In this work, a multiple sound source localization and counting method is presented, that imposes relaxed sparsity constraints on the source signals. A uniform circular microphone array is used to overcome the ambiguities of linear arrays, however the underlying concepts (sparse component analysis and matching pursuit-based operation on the histogram of estimates) are applicable to any microphone array topology.
Our method is based on detecting time-frequency (TF) zones where one source is dominant over the others. By applying any single source direction of arrival (DOA) estimation algorithm over appropriately selected TF components in theses “single-source” zones we obtain local DOA estimates. From the local estimates in a block of consecutive time frames we form a histogram which we have to process in order to acquire the number of active sound sources and their corresponding DOAs. We apply a matching pursuit-based approach (MP) which utilizes a two-width pulse combination in order to account for the contribution of a source to the histogram and accurately pick the DOA. This dual-width approach is illustrated in Fig. 1 where one can observe four clearly visible and similarly shaped peaks, the indexes of which correspond to the DOAs of four simultaneously active sources. We iteratively detect a source, retrieve its DOA and remove its contribution from the histogram until we reach a user defined threshold.

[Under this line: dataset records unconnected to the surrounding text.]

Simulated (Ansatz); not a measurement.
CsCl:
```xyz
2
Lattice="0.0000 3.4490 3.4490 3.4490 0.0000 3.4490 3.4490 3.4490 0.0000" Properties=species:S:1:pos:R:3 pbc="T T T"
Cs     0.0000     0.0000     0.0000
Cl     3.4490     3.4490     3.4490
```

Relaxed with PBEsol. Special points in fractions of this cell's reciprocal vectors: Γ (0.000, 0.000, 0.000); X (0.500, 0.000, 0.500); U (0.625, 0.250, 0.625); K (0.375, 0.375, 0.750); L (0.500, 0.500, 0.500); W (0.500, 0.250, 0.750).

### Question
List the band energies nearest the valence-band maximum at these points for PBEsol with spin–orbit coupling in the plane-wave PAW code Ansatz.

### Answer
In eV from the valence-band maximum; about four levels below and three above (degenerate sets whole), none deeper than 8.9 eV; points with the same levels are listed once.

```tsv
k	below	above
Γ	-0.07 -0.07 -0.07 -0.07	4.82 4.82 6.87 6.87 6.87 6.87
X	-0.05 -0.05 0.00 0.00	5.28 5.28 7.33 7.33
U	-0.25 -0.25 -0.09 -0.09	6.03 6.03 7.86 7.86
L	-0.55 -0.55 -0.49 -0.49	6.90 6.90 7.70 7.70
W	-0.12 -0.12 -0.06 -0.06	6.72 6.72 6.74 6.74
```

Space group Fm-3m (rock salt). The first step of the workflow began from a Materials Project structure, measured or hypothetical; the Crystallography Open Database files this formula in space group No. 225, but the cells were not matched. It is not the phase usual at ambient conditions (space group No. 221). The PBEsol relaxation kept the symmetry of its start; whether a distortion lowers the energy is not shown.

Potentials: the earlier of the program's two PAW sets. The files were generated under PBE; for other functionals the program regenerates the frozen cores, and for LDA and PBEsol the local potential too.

The method is shown to have excellent performance for DOA estimation and source counting, and to be highly suitable for real-time applications due to its low complexity. Through simulations (in various signal-to-noise ratio conditions and reverberant environments) and real environment experiments, we indicate that our method outperforms other state-of-the-art DOA and source counting methods in terms of accuracy, while being significantly more efficient in terms of computational complexity. Representative results can be seen in Fig. 2 where we show the estimated DOA of six simultaneously active sources in a real environment of approximately RT=400 ms of reverberation time and in Table 1 where we provide source counting success rates in terms of a confusion matrix for scenarios up to 6 simultaneously active sources in low reverberation conditions and SNR=20 dB.